Temporary Events Notice
Temporary Event Notices may be given for carrying out licensable activities on a temporary basis - for example, a 'one off' or occasional event. The licensable activities are:
- retail sales of alcohol (and supply of alcohol in clubs)
- regulated entertainment
- provision of late-night refreshment
*** Please read all the information below before applying ***
Eligibility, penalties and regulation summary
A temporary event notice (TEN) is required if you wish to hold an event, involving less than 500 people, at which one or more licensable activities will take place that are not authorised by an existing premises licence or club premises certificates.
A TEN is a notification to the licensing authority that an individual intends to carry on licensable activities for a period not exceeding 168 hours or 7 days.
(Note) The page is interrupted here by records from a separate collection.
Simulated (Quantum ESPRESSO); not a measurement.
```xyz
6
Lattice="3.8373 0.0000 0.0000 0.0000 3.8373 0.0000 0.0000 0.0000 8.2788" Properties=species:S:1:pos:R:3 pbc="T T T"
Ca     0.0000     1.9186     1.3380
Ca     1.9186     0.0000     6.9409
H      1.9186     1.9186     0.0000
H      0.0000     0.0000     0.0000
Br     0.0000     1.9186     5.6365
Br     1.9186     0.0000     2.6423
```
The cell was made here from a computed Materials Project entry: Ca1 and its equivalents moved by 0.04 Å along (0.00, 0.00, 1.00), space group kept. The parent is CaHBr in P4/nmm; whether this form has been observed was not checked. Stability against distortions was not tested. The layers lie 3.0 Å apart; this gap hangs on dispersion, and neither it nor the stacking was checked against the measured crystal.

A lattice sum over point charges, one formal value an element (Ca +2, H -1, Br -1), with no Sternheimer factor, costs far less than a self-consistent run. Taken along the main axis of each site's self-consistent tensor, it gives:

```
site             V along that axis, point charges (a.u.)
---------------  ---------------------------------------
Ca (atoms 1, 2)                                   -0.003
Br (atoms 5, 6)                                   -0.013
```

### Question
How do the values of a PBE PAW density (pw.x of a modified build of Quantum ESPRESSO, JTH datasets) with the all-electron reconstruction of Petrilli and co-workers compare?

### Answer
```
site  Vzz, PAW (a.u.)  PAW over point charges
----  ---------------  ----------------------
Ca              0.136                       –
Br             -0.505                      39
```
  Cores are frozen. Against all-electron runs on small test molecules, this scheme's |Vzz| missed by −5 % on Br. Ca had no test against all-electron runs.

When a TEN is given in accordance with Part 5 of the 2003 Act, a TEN constitutes an authorisation unless withdrawn or cancelled by a counter notice issued by the licensing authority.
Who can give a TENS:
- A TEN can be given by any individual aged 18 or over, but cannot be given by a business or organisation;
- The individual giving the notice is ‘the premises user’;
- An individual who holds a personal licence under the Licensing Act 2003 may give up to 50 TENs in any calendar year, up to 10 of which may be ‘late’ TENs;
- Individuals not holding a valid personal licence are restricted to 5 TENs in any calendar year, up to 2 of which may be late TENs;
- Standard and late TENs, in any combination count towards these overall total limits for TENs;
- A TEN which relates to an event taking place within 2 calendar years counts against the limits for that individual in respect of both calendar years;
- A maximum of 15 TENs can be given in relation to the same premises in any calendar year; and
- Any premises cannot be used for activities authorised by TENs for more than 21 days in any calendar year;
The individual giving the TEN must fulfil certain conditions for the TEN to be a valid authorisation:
The notice has been given on the licensing authority (or licensing authorities where the premises is situated in more than one authority area), with copies to the police and the local authority exercising environmental health functions - This must normally be done no later than 10 working days prior to the proposed event although there is provision for a limited number of late TENs to be served up to 5 working days, but no earlier than 9 working days, prior to the event. Please note the time limits do not include the day of service of the notice or the day of the event, so please make sure you apply in plenty of time.
A fee of £21 is payable with the notice.
Application evaluation process
The decision period to process applications is five days.
The TEN must be given in writing (including by electronic means) to the Licensing Authority at least ten working days before the event.
Unless an application has been submitted electronically, the premises user must also give notice to the Chief Officer of Police no later than ten working days before the commencement of the event period. The Police can serve an objection notice on the Licensing Authority and the premises user if it is believed that the event would undermine crime prevention objectives. Such notice must be served by the Police within 48 hours of receipt of the TEN.
The Licensing Authority must hold a hearing if an objection notice is served, and they may issue a counter notice if it is considered necessary for the promotion of the crime prevention objective. A decision must be made at least 24 hours before the beginning of the event.
The Police may also modify the TEN with the consent of the premises user. In such a case an objection notice will be deemed to have been withdrawn.
Counter notices will be issued by the Licensing Authority if the number of permitted TENs has been exceeded.
Will tacit consent apply?
Tacit consent applies to this application. The maximum period for dealing with applications is normally five days.
If 'tacit consent' applies it means that an application is automatically approved if a decision is not made within the above decision period. In all other cases approval can only be obtained following the decision regardless of the time taken.
It is in the public interest that we must process your application before it can be granted. If you have not heard from us within a reasonable period, please contact us - see below.
The council can’t refuse a notice unless the police or Environmental Health object to it. They must do this within 3 working days of receiving it. They can only object if they think your event could:
- lead to crime and disorder
- cause a public nuisance
- be a threat to public safety
- put children at risk of harm
If there’s an objection, your council’s licensing committee will hold a meeting (called a ‘hearing’) no later than 24 hours before the event (unless all parties agree that a hearing isn’t needed).
At the hearing, the committee will either approve, add conditions or reject the notice.
If the police or Environmental Health object to a late TEN, the notice won’t be valid, and you can’t hold the event.
If you disagree with the licensing committee’s decision, you can appeal to your local magistrates’ court. You must do this within 21 days, and at least 5 working days before the date of your event.
Some applications will be recorded in a public register.
Displaying your notice
You must keep your TEN in a safe place where the event is held.
You must also display a copy of the notice where it can be easily seen.
Fines and penalties
You could be fined if you make any false statements in your application, or face prosecution if you breach the terms of the notice.